FAIRCHILD SEMICONDUCTOR INTERNATIONAL, INC.
2003 Committee Charter : FCS
CHARTER OF THE NOMINATING AND GOVERNANCE COMMITTEE
The nominating and governance committee is appointed by the board of directors (1) to assist the board by identifying individuals qualified to become board members, and to recommend to the board the director nominees for the next annual meeting of stockholders; (2) to recommend to the board the Corporate Governance Guidelines applicable to the company; (3) to lead the board in its annual review of the board's performance; and (4) to recommend to the board director nominees for each committee.
The committee shall consist of no fewer than three members. The members of the committee shall meet the independence requirements of the New York Stock Exchange. The members of the committee shall be appointed and replaced by the board.

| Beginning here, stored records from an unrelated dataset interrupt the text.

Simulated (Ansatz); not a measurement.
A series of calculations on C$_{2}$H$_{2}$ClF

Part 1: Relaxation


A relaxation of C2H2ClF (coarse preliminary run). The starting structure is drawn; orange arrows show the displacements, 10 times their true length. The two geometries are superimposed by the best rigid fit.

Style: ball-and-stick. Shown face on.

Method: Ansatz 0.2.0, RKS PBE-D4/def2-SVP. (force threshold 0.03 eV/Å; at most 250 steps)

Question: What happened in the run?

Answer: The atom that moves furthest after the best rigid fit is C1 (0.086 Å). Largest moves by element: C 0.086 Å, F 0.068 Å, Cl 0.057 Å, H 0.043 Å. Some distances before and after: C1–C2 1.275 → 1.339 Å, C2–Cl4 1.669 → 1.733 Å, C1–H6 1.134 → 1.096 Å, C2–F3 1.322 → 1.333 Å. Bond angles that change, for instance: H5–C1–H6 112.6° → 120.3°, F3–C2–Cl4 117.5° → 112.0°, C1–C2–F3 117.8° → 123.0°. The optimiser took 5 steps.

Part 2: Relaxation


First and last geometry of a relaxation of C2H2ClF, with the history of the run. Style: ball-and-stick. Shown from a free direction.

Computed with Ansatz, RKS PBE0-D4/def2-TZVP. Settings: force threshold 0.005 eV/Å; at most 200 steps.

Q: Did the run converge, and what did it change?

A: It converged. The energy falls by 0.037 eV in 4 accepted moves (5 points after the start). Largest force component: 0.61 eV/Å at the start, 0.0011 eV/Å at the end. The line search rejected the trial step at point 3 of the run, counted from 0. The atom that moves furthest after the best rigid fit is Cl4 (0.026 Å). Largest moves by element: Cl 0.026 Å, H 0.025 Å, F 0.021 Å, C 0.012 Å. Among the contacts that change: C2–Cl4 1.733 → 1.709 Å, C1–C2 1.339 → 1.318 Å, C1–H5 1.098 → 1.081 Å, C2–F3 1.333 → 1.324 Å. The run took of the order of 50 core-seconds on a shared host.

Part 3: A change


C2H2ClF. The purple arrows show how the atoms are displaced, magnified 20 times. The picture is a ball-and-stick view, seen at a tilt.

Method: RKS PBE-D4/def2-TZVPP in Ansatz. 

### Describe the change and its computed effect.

Committee Authority and Responsibilities
1. The committee shall have the sole authority to retain and terminate any search firm to be used to identify director candidates and shall have sole authority to approve the search firm's fees and other retention terms. The committee shall also have authority to obtain advice and assistance from internal or external legal, accounting or other advisors.
2. The committee shall lead the board in developing criteria for selecting new directors, and shall, as necessary, actively seek individuals qualified to become board members for recommendation to the board.
3. The committee shall receive comments from all directors and report annually to the board with an assessment of the board's performance, to be discussed with the full board following the end of each fiscal year.
4. As part of its leadership role in shaping the corporate governance of the company, the committee shall monitor and periodically report to the board on the effectiveness of the board's committee structure, communication between management and the board, the performance of management in implementing board directives, and other issues considered by the committee to be relevant in assessing the company's governance.
5. The committee shall review and reassess the adequacy of the Corporate Governance Guidelines of the company and recommend any proposed changes to the board for approval.
6. The committee may form and delegate authority to subcommittees when appropriate.
7. The committee shall make regular reports to the board.
8. The committee shall review and reassess the adequacy of this charter annually and recommend any proposed changes to the board for approval. The nominating and governance committee shall annually review its own performance.
9. The committee shall make an annual report to the board of directors on succession planning for the chief executive officer and senior management of the company.